What is Uncrystallised Funds Pension Lump Sum (UFPLS) – series of withdrawals?
Taking a series of Uncrystallised Funds Pension Lump Sums (UFPLS) is effectively a form of phased retirement (or “staggered vesting”) which is a means of taking retirement benefits from an uncrystallised pension plan without first having to move the funds into a drawdown pension plan. The main objective is to provide a greater degree of control and flexibility over your pension fund.
Compared to a conventional annuity, where the basis of income is fixed at outset and is unable to be amended, taking a series of UFPLS payments allows more flexibility with income being varied according to changing needs.
In order to take advantage of UFPLS there are a number of conditions that need to be met:
- You must be aged 55 or over or, if younger, meet ill-health conditions.

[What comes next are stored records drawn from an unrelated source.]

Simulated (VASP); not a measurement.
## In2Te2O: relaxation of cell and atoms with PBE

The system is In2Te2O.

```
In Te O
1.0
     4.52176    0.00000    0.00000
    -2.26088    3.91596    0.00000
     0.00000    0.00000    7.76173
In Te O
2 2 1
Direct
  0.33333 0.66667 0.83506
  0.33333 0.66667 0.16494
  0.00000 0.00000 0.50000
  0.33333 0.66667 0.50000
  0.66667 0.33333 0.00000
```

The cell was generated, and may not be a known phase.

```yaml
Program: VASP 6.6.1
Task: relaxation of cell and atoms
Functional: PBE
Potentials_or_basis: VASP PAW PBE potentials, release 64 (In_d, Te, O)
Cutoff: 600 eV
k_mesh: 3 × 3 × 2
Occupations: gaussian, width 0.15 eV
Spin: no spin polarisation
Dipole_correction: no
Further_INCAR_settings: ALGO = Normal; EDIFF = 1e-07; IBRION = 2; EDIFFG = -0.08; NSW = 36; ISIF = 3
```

- The payment must be payable from your uncrystallised rights held in a money purchase pension.
- If you are aged under 75, you must have more lifetime allowance remaining than the lump sum required.
- If aged over 75, you must have some lifetime allowance remaining.
- If you have primary or enhanced protection with protected tax free cash or a lifetime allowance enhancement factor but the lump sum allowance is less than 25% you can’t take your benefits as a UFPLS.
- Where scheme specific lump sum protection exists, the right to the higher TFC would have to be given up in order to use UFPLS.